In KILN PEOPLE I have fun with a what-if. There is a new science "soulistics" that lets people imprint their souls into clay golems, making temporary duplicates, at will. I run with every implication - and pun - possible.

But I haven't answered NoOne yet. Here goes.

I do NOT believe science and modernism are under concerted attack from all directions because they have failed to provide enough answers.

I believe they are under attack because romantics have come to realize that modernism is winning. It is providing. It is answering. If something isn't done soon, the Enlightenment will push back the darkness and romantics fear it will mean an end to color and shadows and mysteries and hierarchies and drama and love and lust and fear and reverence... and they are partly right. The bad parts of all those things will be scorched and burned away...

... leaving all the good and fun and blessed parts for people to indulge in all they want. But that prospect, in itself, terrifies romantics. Take William Gibson's "The Gernsback Continuum", in which he cries out for a world of filth and smut and crime and grit, as opposed to one of sterile plastic and sterilized food pills... as if those two are the only choices. (Romantics love dichotomies.)

No, I like to believe this spasmodic and savage attack upon modernity, from left and right and all directions, is a manifestation that humanity is waking up... and some of us are really grouchy in the morning. We'd rather roll over, back into the familiar drama of our long romantic nightmare.

Oh, and Yngve said..."The conflict between reason and unreason, modernity vs. romanticism, has rarely been depicted better than in the movie FORBIDDEN PLANET."

I agree! I love to see movies that turn out NOT to have any villains, per se, but still involve enough tension, tragedy, action to be interesting. Like the first Rocky movie, which had no (major) villain, but dealt with a triumphant self-improvement campaign. Forbidden planet has all of the qualities of a great Greek tragedy, including a penalty for hubris... and yet, the overall tone does not demean human daring and ambition. It simply warns that fools who are not cautious will pay a price.

Anonymous said...

"I agree! I love to see movies that turn out NOT to have any villains, per se,"

Which makes me wonder if you've seen Princess Mononoke, and perhaps, Spirited Away. (and again, I wonder what you'd think of Promethea.)

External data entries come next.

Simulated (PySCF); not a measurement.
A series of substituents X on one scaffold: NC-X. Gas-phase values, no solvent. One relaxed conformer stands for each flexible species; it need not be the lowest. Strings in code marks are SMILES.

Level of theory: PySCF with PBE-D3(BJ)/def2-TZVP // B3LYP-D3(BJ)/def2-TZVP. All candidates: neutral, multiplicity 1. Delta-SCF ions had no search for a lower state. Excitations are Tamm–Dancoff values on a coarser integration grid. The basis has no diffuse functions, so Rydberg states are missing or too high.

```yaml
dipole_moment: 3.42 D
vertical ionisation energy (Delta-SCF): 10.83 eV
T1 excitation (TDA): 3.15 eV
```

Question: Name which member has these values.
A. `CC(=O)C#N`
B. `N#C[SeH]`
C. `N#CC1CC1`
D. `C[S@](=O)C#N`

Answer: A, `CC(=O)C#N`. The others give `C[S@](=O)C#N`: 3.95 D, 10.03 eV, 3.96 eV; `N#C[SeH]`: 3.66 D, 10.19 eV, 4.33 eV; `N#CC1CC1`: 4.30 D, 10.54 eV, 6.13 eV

I'm not sure that I'd call Gibson a romanitc just because he wrote a story in which a protagonist is so horribly shocked by a simplistic childhood dreamworld coming to life that he clutches for a current, fucked up world.

I realize that this essay is leading towrds a point, but I'm a bit impatient. One book I recently checked out of the library (Herman Hesse's "The Glass Bead Game" suggests (I think, haven't really gotten into it yet) that one of the worst things a person can do is live in a world of pure speculation and debate and not act on their convictions to physically change their society. Sometimes the internet, and this ongoing discussion, feel like this.

Ah well, at least I still have thepetitionsite.com, care2.com, Moveon.org, and truemajority.org to join with me in actual action.

And there are protets lined up for the 19th and 20th. Onward ho!

Anonymous said...

I'm not sure that science can deal with morality. Just because there have been areas which people have tried unsuccessfully to mark off from science, only for science to prove that it can handle them does not mean that there are no real areas where science cannot answer.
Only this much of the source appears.